Lebanese-British human rights lawyer Amal Clooney quits UK envoy post over Brexit
Clooney became the third lawyer to part ways with Prime Minister Boris Johnson's government, after it introduced legislation that would rewrite its post-Brexit obligations to the European Union over Northern Ireland.
Undermining the rule of law "threatens to embolden autocratic regimes that violate international law with devastating consequences all over the world", she wrote in a letter to Foreign Secretary Dominic Raab and seen by AFP.
"Although the government has suggested that the violation of international law would be 'specific and limited', it is lamentable for the UK to be speaking of its intention to violate an international treaty signed by the prime minister less than a year ago."
On her appointment to the UK role in April 2019, Clooney had said she welcomed the opportunity to build on her legal defence of persecuted journalists by working with the government to champion a free press around the world.

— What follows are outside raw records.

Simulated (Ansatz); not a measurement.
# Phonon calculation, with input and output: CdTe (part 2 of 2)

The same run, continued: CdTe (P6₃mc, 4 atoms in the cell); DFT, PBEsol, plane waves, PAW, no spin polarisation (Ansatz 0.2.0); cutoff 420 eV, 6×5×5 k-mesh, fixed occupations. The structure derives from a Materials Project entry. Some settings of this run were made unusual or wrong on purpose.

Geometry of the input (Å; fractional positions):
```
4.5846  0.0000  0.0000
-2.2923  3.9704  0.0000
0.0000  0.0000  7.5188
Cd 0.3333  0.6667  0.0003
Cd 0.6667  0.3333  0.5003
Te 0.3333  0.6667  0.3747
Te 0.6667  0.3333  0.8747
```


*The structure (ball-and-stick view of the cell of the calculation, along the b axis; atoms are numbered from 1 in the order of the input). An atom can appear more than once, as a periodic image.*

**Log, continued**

"I accepted the role because I believe in the importance of the cause, and appreciate the significant role that the UK has played and can continue to play in promoting the international legal order," she wrote.
"However, very sadly, it has now become untenable for me, as special envoy, to urge other states to respect and enforce international obligations while the UK declares that it does not intend to do so itself."
While conceding the UK internal market bill violates the EU Withdrawal Agreement, the government argues it is needed to protect the country's territorial integrity in case the EU seeks to unfairly impede trade with Northern Ireland.
The argument has failed to persuade two other jurists who have quit their government roles recently including its most senior law officer for Scotland, Richard Keen.
He said in his resignation letter to Johnson he had "found it increasingly difficult to reconcile what I consider to be my obligations as a law officer with your policy intentions with respect to the UKIM bill".
After quelling one backbench revolt over the legislation and under pressure to make its intent clearer, the government on Thursday issued a document spelling out various scenarios in which the bill's provisions would be executed.
But in an apparent olive branch to Brussels, the document said the government would also seek to resolve post-Brexit disputes with the EU in "appropriate formal dispute settlement mechanisms", not unilaterally.
The document was released as the chief negotiators for EU-UK trade talks met in Brussels, to try again to avoid a potentially ruinous breakdown when a post-Brexit transition period expires at the end of this year.